FedCom: A Byzantine-Robust Local Model Aggregation Rule Using Data
Commitment for Federated Learning
- URL: http://arxiv.org/abs/2104.08020v1
- Date: Fri, 16 Apr 2021 10:29:26 GMT
- Title: FedCom: A Byzantine-Robust Local Model Aggregation Rule Using Data
Commitment for Federated Learning
- Authors: Bo Zhao, Peng Sun, Liming Fang, Tao Wang, Keyu Jiang
- Abstract summary: Federated learning allows multiple clients to collaboratively train statistical models without disclosing private data.
There may exist Byzantine workers launching data poisoning and model poisoning attacks.
Most of the existing Byzantine-robust FL schemes are either ineffective against several advanced poisoning attacks or need to centralize a public validation dataset.
We propose FedCom, a novel Byzantine-robust federated learning framework by incorporating the idea of commitment from cryptography.
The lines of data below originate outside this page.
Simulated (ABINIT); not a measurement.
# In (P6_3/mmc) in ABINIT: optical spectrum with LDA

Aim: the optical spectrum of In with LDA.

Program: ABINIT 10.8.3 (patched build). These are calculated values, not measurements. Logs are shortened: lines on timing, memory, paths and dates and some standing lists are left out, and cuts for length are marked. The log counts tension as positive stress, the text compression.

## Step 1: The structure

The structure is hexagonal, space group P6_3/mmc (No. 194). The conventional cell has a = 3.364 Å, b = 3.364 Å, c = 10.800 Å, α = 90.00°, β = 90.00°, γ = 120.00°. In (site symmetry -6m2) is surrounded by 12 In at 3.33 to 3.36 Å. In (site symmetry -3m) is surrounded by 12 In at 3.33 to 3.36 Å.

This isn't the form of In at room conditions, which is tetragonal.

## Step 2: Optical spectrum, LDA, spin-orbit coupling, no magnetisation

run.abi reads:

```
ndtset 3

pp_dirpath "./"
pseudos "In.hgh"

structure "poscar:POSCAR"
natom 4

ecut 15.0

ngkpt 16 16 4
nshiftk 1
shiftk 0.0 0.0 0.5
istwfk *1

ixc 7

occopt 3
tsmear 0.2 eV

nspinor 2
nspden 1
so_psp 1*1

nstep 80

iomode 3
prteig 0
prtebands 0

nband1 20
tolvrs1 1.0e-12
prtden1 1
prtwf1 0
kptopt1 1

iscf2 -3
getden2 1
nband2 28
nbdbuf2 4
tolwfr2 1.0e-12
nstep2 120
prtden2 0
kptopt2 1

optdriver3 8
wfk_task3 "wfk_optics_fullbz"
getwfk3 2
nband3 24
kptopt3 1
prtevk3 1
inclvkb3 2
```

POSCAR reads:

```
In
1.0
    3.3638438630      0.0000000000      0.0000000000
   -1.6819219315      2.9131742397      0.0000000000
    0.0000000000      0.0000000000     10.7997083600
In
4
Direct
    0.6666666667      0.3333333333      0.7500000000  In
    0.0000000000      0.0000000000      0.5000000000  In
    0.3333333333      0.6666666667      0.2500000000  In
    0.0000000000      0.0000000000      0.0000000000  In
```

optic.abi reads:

- Score: 8.165895353387853
- License: http://creativecommons.org/licenses/by-nc-nd/4.0/
- Abstract: Federated learning (FL) is a promising privacy-preserving distributed machine
learning methodology that allows multiple clients (i.e., workers) to
collaboratively train statistical models without disclosing private training
data. Due to the characteristics of data remaining localized and the
uninspected on-device training process, there may exist Byzantine workers
launching data poisoning and model poisoning attacks, which would seriously
deteriorate model performance or prevent the model from convergence. Most of
the existing Byzantine-robust FL schemes are either ineffective against several
advanced poisoning attacks or need to centralize a public validation dataset,
which is intractable in FL. Moreover, to the best of our knowledge, none of the
existing Byzantine-robust distributed learning methods could well exert its
power in Non-Independent and Identically distributed (Non-IID) data among
clients. To address these issues, we propose FedCom, a novel Byzantine-robust
federated learning framework by incorporating the idea of commitment from
cryptography, which could achieve both data poisoning and model poisoning
tolerant FL under practical Non-IID data partitions. Specifically, in FedCom,
each client is first required to make a commitment to its local training data
distribution. Then, we identify poisoned datasets by comparing the Wasserstein
distance among commitments submitted by different clients. Furthermore, we
distinguish abnormal local model updates from benign ones by testing each local
model's behavior on its corresponding data commitment. We conduct an extensive
performance evaluation of FedCom. The results demonstrate its effectiveness and
superior performance compared to the state-of-the-art Byzantine-robust schemes
in defending against typical data poisoning and model poisoning attacks under
practical Non-IID data distributions.